The general term "shearing" refers a reduction in viscosity due to mechanical shearing in the engine, transmission, whatever unit the fluid is used in.

One thing that's important to know is that oil grades (like 30 or 40) are wide bands of measured viscosities. There is a whole range of true viscosity covered by "40", for instance.

GC is a very thick 30, just a couple of fractions off of being a 40 (specs say 12.1 cSt@100C I believe), "40 weight" starts at 12.5. M1 0W40 is a thin 40. It's not right on the edge, but is thinner than most 40s. It's specified as 14.1cSt@100C IIRC.

After 6000km (not miles) in my M52, M1 0W40 was in the high 11s or low 12s as measured by a lab. After 8000-10,000km GC in the same engine is still in the 12s. All of these samples were lab tested. M1's wear protection was just fine, but I like oils which stay at the viscosity they are supposed to be.

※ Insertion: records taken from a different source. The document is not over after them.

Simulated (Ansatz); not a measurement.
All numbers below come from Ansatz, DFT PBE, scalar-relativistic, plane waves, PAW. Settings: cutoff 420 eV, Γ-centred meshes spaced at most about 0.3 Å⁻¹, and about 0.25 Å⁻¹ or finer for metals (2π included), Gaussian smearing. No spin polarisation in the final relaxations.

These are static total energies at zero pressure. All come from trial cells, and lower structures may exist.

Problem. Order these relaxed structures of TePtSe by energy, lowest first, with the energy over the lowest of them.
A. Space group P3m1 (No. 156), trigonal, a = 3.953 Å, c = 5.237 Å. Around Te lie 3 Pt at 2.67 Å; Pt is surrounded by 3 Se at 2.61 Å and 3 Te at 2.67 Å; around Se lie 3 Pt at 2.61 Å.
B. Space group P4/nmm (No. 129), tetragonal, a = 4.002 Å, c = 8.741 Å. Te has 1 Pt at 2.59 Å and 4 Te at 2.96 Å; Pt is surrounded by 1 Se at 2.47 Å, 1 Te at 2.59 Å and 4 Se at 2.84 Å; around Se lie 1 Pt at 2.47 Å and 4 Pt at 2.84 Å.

Further, I found all of the engines I had around the early 2000s (BMW M52, Acura Integra with the B18A1, Porsche 968 with the Variocam 3.0L) were all noisy on Mobil1 (0W40 in the BMW, 5W30 in the Integra, 15W50 in the Porsche). If you google "Mobil1 noise" you'll get all kinds of stuff. It affects some people, others don't seem to notice. My M52 was so much quieter on anything that didn't come in an M1 bottle that I switched and am not likely to ever switch back. YMMV. For me the difference in engine noise both idling in the garage and winding it out on the street was unmistakable and dramatic.

Something to keep in mind - dino oils are WAY better than they used to be. Unless you have extreme cold temperatures where you need an oil that's thin in very cold temperatures but still "tough enough" for European specs when up to temp, or you want to run long dealer-style change intervals synthetics aren't truly necessary in most cases. Direct injection engines cause concern as well because in North American tune most of them run rich and contaminate the oil with fuel (basically pouring a solvent into your motor oil). If you're under warranty, don't fool around and just use something that says BMW LL-01 on the bottle (I recommend GC).

My favourite oil in my M52 was Shell Rotella-T 15W40 dino HDEO. Smooth, quiet, cheap, great lab results. I could only run it in the summer, and you couldn't run a full CBS oil change interval but the lab confirmed great results and lots of oil life left changing between 8,000km and 10,000km. Second favourite was Rotella T6 5W40 group III synthetic. That I can run all year round though it's not quiet as smooth and quiet as T.

I'll probably start running Rotella in my N52 this summer (extended warranty expires). Right now I'm running GC.

Some people really like the BMW dealer oil. My dad ran that in his mostly-highway M62TU at half the dealer interval (an extra oil change mid-way between when the car said it needed changing). There were red deposits and staining all over, top end ticking, bottom end knocking, VANOS noises - the thing sounded like a diesel. We did a driveway oil change to GC and on restart 75% of the noises were gone. We had to run a bit of a cleanup regimen but we eliminated the VANOS and all other noises and it purred like a kitten within a few months.